I don't think a new syntax is needed for this. Type checkers can already support a pattern like:

@overload
def is_string_list(x: List[str]) -> Literal[True]: ...
@overload
def is_string_list(x: List[object]) -> bool: ...

It is of course more verbose, but I don't think saving two lines of code is worth adding yet another special form.
Also this can be generalized to type asserts:

@overload
def assert_is_string_list(x: List[str]) -> None: ...
@overload
def assert_is_string_list(x: List[object]) -> NoReturn: ...

--
Ivan




On Thu, 1 Oct 2020 at 00:42, Eric Traut <eric@traut.com> wrote:
I don't see much overlap between user-defined type guards and `typing.cast`. `cast` is never used for conditional type narrowing, nor can it affect control flow within a program. `cast` also doesn't involve any logic at runtime; it simply returns the value that it was passed. Plus, as you've pointed out, `cast` does not enforce that the output type is a narrower type than the input type.

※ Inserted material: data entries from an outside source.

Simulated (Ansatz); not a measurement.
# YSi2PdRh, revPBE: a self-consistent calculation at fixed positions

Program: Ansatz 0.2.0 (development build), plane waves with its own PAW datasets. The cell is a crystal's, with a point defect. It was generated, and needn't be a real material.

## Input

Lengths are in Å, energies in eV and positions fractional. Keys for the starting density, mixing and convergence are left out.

A user-defined type guard is a user-defined function that is called in a conditional expression within an if/else statement. It contains logic that executes at runtime, and the bool response changes the flow of control in the program. At static type checking time, a user-defined type guard allows the type checker to understand more about the implied type of an expression within the if/else code blocks.